Starting in 2015, Iowa residents will have the option to download a copy of their driver's license to a mobile application for free. This smartphone license is the first of its kind in the United States, and users protect the document with a PIN known only to the holder of the license. Traditional, plastic copies will still be available after the transition to digital licenses.
Instead of fishing through a wallet or glove compartment to find a driver's license, motorists simply show a police officer the smartphone app, and the identification is handy and accessible. Airport security, alcohol sales, merchandise returns and other transactions that require a valid ID now have more convenient ways to process the information.
Saving a few minutes for just one person may not seem like a big deal when it comes to finding one driver's license. However, multiply a few minutes by several thousand times and the cumulative time savings become apparent. Handing over a phone may be faster than searching for documentation in a wallet. Most people already have a phone on hand as they thumb through apps waiting in line or sitting in traffic. Consumers instinctively reach for cellphones more often than their wallets.
Iowa claims this digital document is very secure, and the state plans to implement the driver's license sometime in 2015. Iowa plans to be forward-thinking by putting more licenses onto digital formats, such as hunting and building permits. Other states may not accept the digital license as proof of identity, even though more than 30 states allow digital driver's insurance cards.
This type of technology takes advantage of consumer-based mobile apps already on the market. Shoppers download coupons in stores, through websites and via text messages thousands of times per day. Instead of paper cutouts, consumers show UPC-ready coupons on smartphones to take advantage of sales, manufacturer's deals and discounts. Mobile coupons are tracked more efficiently, and they let companies take advantage of targeted selling.

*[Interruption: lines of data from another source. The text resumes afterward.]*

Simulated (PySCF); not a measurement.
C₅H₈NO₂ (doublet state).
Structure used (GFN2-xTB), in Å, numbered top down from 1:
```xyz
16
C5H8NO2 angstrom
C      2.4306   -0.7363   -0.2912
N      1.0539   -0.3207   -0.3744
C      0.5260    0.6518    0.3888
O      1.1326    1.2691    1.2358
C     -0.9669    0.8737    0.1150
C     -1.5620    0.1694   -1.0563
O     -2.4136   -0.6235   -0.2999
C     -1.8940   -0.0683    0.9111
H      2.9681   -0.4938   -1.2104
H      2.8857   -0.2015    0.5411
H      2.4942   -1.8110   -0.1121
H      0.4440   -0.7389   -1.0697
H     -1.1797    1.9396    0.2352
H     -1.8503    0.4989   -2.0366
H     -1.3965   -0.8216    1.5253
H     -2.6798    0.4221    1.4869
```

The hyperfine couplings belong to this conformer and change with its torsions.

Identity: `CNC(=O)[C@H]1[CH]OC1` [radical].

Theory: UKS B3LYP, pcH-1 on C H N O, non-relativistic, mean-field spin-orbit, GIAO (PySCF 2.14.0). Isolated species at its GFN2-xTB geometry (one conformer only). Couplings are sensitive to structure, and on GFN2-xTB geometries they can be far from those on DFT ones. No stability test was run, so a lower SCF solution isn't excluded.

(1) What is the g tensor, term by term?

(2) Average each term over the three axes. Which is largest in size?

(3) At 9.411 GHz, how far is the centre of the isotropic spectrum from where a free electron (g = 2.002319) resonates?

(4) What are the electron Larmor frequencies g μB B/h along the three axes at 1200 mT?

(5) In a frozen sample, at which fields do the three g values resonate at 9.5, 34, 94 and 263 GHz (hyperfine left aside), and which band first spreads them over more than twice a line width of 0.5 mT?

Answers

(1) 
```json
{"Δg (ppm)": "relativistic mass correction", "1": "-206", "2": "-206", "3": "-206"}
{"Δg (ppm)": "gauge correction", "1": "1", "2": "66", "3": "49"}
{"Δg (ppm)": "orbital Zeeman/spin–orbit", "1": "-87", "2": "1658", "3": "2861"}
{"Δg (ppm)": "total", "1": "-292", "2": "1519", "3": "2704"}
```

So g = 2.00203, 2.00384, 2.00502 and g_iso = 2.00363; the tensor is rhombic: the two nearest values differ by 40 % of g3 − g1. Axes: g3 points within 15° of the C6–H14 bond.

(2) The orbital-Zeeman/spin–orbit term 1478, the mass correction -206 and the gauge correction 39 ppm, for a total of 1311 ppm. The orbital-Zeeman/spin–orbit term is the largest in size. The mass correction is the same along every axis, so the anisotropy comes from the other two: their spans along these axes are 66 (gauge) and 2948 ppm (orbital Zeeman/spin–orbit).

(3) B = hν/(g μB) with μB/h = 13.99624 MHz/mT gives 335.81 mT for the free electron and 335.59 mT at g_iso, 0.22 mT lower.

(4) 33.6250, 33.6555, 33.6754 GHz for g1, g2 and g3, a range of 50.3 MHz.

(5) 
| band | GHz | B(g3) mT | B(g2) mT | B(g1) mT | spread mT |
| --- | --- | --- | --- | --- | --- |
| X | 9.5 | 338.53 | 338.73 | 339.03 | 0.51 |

The same type of technology may be used for mobile licenses. Instead of receiving a paper copy of renewal documentation a few months before a driver's license expires, motorists can renew the vital document within a few minutes using mobile app technology. This way, smartphone license technology saves taxpayer money by reducing staff time, increasing efficiency and preventing gaps in the system. Iowa's initiative is a win-win scenario for taxpayers, law enforcement agencies and consumer advocates.
Other states will likely follow Iowa's example. More populous states such as California, New York, Texas and Illinois stand to benefit even more from digital driver's license technology when millions of people latch onto having these documents as smartphone apps instead of plastic cards in wallets. Saving time, and thereby saving money, is in everyone's interest, so state governments can focus on more pressing issues.